I am a life-long Alaskan (72 years), I am finally jumping in to the debate over SB21 … that I do so now is due to a sickening sense that folks are more concerned about jobs and ‘now’ than they are about what I see down the road … an avalanche of debt for the State of Alaska, and no way to get rid of it. Well, of course, there IS a way to eliminate the debt … three ways, actually … tap into the Permanent Fund, reinstitute State income tax, or institute a state sales tax.
First, the oil companies are not here because they love us and want to see Alaska do well. They are here for the oil. Period. And until that last drop runs down the pipeline to Valdez, they aren’t leaving. They posture and protest, and threaten, that jobs will be lost, work will slow down, the sky will fall … because they have to pay Alaskans, who own the oil, a fair share of taxes.
Here’s a little history: I lived through three of the four resource extractions that have been taken out of Alaska. I missed the gold rush. After that, were the canneries, who used fish traps with impunity to rape and pillage nearly the entire salmon industry in Alaska. Statehood stopped that.
Next on the scene was the timber industry. Alaska had always supported a small thriving sawmill industry that sustained itself, but there was all that timber, virtually free, and in popped two pulp mills … one in Ketchikan, 1954, and one in Sitka in 1959. Having to log under ‘rules’ didn’t suit them, so by the 1980’s they had abandoned Alaska with their riches.
And then came oil. Different though. Oil was after a finite, non-renewable resource. Fish hatcheries and reforestation will never replace oil when it’s gone. With oil, we felt rich. We were rich. We had people like Gov. Hammond giving us the PFD so we could all share, and people like Byron Mallott ensuring it was set up for our benefit. We had many leaders who cared more for the well-being of the State than for short term gain. We got railroaded. The resource rapists are several giants who are sitting on our resource and threatening us. They quit buying legislators, and instead made sure they got ‘company people’ elected into positions which would guarantee the oil companies would be writing the laws to get oil as cheaply as possible. What do the people of Alaska have to hope for when the oil is gone? Go back to paragraph one. That is what our choices will be.

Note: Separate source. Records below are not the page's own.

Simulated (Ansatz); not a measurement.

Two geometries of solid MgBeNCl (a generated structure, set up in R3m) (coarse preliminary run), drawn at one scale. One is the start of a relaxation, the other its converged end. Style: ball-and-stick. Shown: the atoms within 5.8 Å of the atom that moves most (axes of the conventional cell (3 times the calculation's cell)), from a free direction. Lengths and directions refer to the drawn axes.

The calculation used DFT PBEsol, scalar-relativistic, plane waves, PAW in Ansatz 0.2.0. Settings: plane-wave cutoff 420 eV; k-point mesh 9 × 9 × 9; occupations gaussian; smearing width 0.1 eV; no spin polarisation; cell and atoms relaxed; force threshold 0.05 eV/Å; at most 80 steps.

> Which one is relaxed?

I live in Alaska because I love it. I hate to see it suffer at the hands of interests who don’t care. Alaska deserves better. We deserve better. We deserve not to be left holding the bag of interminable debt. Sending SB21 back to the legislature for a rewrite so that Alaska gets a fair and equitable share of our resource money will not make the oil companies go away. What do you want our future to look like? If you don’t care, well, so be it. If, however, you can see down the road, let’s work together to make sure Alaska gets its fair share now, so we can invest in a future when there is no oil.
Read the pertinent material; know the truth; vote early; vote smart.